I had teachers that I really liked at school and also teachers that no one liked. One teacher, Mr. Caldwell taught us physics for two years after which he transferred to another school nearby where he taught my friend physics untill one class the police came and took him away in handcuffs. His home and laptop were evidentally searched and he was convicted of multiple counts of child pornography. Thinking back he was always sat at his desk in front of us with his laptop open and would often close it when one of us went to ask him a question - now we know why!
My Latin teacher was a lovely man, Mr. Morgan. Friendly and talkative he would chat with us about anything and always had time for us. He was a terrible teacher though, he had no classroom control, barely being able to keep the topic of discussion on the subject he was teaching. In our vocabulary tests many boys would leave their books open to cheat and he wouldn't ever make us close them. He read through the text book going off on tangents here and there until the bell rang.

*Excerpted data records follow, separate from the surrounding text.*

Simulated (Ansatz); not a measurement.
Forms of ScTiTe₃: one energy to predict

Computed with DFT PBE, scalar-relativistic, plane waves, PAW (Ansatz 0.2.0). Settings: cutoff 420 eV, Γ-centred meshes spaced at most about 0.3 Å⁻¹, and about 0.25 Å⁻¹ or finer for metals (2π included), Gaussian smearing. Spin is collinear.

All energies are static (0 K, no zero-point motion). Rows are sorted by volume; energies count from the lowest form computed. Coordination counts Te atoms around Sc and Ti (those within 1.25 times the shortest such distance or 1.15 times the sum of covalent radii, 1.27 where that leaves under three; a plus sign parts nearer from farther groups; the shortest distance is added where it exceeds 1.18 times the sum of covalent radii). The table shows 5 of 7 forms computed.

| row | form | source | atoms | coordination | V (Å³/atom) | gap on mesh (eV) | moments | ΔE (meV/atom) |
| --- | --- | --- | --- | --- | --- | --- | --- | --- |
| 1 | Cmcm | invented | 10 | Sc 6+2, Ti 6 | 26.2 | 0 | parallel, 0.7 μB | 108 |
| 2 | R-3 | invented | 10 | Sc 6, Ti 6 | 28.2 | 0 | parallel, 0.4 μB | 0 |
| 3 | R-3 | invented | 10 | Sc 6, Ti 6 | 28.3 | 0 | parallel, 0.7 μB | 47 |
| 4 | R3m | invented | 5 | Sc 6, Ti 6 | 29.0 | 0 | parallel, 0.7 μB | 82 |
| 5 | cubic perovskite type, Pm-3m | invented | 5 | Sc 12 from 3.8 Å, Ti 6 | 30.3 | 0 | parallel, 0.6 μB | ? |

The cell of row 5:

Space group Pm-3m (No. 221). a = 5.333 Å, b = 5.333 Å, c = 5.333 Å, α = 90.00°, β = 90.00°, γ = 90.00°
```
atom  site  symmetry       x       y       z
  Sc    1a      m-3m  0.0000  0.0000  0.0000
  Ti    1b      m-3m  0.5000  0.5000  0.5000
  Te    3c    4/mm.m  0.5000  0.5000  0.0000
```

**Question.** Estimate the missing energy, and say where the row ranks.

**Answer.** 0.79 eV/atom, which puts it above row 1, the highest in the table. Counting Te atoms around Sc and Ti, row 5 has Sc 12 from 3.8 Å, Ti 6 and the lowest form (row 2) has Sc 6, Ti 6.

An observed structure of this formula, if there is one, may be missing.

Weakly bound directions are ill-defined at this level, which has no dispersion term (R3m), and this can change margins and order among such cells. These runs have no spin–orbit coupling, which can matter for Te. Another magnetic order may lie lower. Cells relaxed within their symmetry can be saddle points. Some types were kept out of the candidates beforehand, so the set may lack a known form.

In ancient times fathers would find the best tutor they could for their child to study under, shouldn't we be a little more discerning?
It's almost a cliche to say that different people learn in different ways, anyone who has met a real bookworm or carpenter or a mathematician can see it instantly. It's so obviously true that it's almost not worth rehashing except for the fact that the school systems still completely ignores it. The fact, that stares us all in the face poses a direct threat to the schooling system because there is no way it can offer individualized curricula without disbanding the idea of 'schooling.'
It could be done. John Taylor Gatto managed to 'mentor' his students who all followed their own individual interests, spending much time out of the classroom, out of school, completely unsupervised, the result? Gatto won New York Teacher of the Year 3 times, famously quitting in the OP ED pages of the New York Journal while still Teacher of the Year saying he was no longer willing to hurt children. During his time as a highschool teacher he raised the standard of inner city students of "ghetto schools, filled with blacks and hispanics who had never eaten off a tablecloth" enough that they were competing academically with the "Hoity-toity" schools on the upper west side.
The reason we don't do it? It certainly makes you think that perhaps schooling isn't really about academics.